Great teaser, Ruth. I wish I could make it to LinuxCon to see your full talk.

Hi Ben, I've heard a lot about Linux Con too. One of my team mate was there. Someday we can make it :)

Another thing, too many open source projects start with two strikes against them, even when potential users are able to find the. Many projects burden themselves with unprofessional naming and presentation. Not so much a problem if trying to get developers interested, but for the general user, the software'r attraction is crippled by third rate names like Grub, Gimp..., lame websites, etc. It's hard to take someone seriously who shows at a job interview wearing plaid and strips and paisleys.

As someone who has been fairly successful in marketing open source projects due to my love & passion of the ideology, I loved seeing this piece on Hacker News. I actually picked up my life and moved from Detroit to Atlanta just to work for an open source blockchain company.

I wrote a lengthy reply to this in the Hacker News thread and I think anyone here would love reading it too. It makes me want to share my experiences and wisdom at Linux Con as I would imagine that audience really needs to hear what I would say!

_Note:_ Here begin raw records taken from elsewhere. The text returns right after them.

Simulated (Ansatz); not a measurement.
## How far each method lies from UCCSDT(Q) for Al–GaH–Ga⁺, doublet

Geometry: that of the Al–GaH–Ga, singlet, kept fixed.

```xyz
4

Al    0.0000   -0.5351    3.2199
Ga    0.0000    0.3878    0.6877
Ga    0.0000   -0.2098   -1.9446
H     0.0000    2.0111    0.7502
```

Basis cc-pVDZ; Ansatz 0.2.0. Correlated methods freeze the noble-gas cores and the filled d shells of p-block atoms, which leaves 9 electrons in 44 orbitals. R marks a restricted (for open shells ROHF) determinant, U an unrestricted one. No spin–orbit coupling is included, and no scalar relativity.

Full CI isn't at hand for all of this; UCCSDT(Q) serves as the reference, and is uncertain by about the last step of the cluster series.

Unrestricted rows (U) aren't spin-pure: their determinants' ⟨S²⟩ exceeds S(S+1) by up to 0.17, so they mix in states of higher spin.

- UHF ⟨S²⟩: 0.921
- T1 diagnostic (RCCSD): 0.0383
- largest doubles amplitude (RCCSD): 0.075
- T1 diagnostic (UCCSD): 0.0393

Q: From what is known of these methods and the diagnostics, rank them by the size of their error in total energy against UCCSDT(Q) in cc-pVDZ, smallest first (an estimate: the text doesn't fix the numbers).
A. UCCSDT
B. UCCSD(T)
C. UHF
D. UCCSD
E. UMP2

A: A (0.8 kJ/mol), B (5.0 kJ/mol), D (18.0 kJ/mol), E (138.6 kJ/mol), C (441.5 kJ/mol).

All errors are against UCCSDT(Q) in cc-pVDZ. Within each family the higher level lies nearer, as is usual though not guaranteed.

Here's the Hacker News Thread: https://news.ycombinator.com/item?id=12267601

Thanks for the article Ruth. There is a lot of room in those technology projects for the human side of what is being worked on. I always stress to make communication human readable. It is mind-blowing how many project website do not explain what the project is about or kinda assume the obviousness. I also see that the inherent tech aspect of these projects, especially in the development phase do not have any room for that kind of communication. As community strategist I see there is a big responsibility for community managers to integrate marketing skills into the job, like Jono Bacon mentioned in his earlier article about the spider and the starfish (http://www.jonobacon.org/2015/01/19/bridging-marketing-and-community/).

Another thing that I think is very important is that we need to be aware the gap between humans and technology is getting larger everyday. Only in communicating clearly and in a human way from the very beginning can we keep connect the two in a meaningful way and keep technology sane and beneficial in supporting mankind.